I wish I had a dime for every school that crams a laptop 1:1 into students’ hands and calls it online learning.
Students taking notes on a laptop while their teachers lecture is not online learning—even if the kids surf the Internet while the teacher talks. Teachers delivering standardized, one-size-fits all learning to batches of kids using online textbooks or Internet-generated lesson plans is not online learning. Students typing homework on Microsoft Word is not by itself online learning.
As I’ve looked at schools that are blending online learning into brick-and-mortar environments, I have noticed a growing trend of labeling all tech-rich learning as online learning. But computers are powerless to transform the education system into one that is actually student-centric and individualized unless educators use the computers to allow for anytime, anyplace, any pathway, and anyplace learning—the essence of authentic customization. That’s why when we published a white paper about the rise of blended learning, Michael Horn and I were careful to define blended learning as any time a student learns at least in part at a supervised brick-and-mortar location away from home and at least in part through online delivery with some element of student control over time, place, path, and/or pace.
Tom Vander Ark addresses this same issue in his blog “Tech-rich learning may not be blended.”
Last week I visited the Acton Academy in Austin, Texas, where 17 lucky 1st through 5th graders get to learn individually in the morning, then apply that learning in teams in the afternoon. During the morning individual-learning time, I saw two students on Dreambox Learning, three on ALEKS, one on Rosetta Stone, and the rest engaged in small group instruction or pencil-and-paper work.
Those students working online to progress along a self-paced, individualized pathway were experiencing true online learning. There was nothing standardized or factory about it.

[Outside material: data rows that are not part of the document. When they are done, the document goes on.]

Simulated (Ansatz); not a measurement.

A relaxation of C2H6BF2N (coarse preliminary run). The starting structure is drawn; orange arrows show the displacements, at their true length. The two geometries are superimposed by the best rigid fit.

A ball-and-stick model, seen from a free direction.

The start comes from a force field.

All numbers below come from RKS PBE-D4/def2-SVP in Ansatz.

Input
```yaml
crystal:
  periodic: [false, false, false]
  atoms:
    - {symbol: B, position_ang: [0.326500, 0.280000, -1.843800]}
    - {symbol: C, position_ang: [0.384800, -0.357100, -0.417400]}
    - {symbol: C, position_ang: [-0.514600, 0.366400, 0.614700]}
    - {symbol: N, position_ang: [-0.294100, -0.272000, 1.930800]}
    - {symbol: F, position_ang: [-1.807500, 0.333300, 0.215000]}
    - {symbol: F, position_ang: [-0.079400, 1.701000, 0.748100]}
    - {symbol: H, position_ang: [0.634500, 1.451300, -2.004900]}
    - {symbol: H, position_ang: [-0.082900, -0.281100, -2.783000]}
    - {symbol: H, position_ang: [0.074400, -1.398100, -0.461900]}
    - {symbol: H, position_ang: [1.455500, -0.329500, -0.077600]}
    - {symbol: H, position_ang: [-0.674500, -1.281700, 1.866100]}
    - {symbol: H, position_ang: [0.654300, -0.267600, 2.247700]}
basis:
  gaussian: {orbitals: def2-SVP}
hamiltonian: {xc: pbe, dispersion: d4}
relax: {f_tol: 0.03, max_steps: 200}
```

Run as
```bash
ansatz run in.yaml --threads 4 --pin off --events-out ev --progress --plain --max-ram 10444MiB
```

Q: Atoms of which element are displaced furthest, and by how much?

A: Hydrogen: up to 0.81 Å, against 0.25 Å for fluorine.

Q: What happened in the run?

I wish I could think of the perfect analogy to convey this idea that online computers by themselves do not mean online learning. I’ve thought that it’s like having a car, but using a horse and buggy to pull it instead of turning on the engine. But that’s not quite it.
If you can think of a better analogy that conveys this idea, I’d love it! It should start something like “Online learning without student control of path and pace is like…” The best analogy gets a copy of Disrupting Class, signed by Michael B. Horn.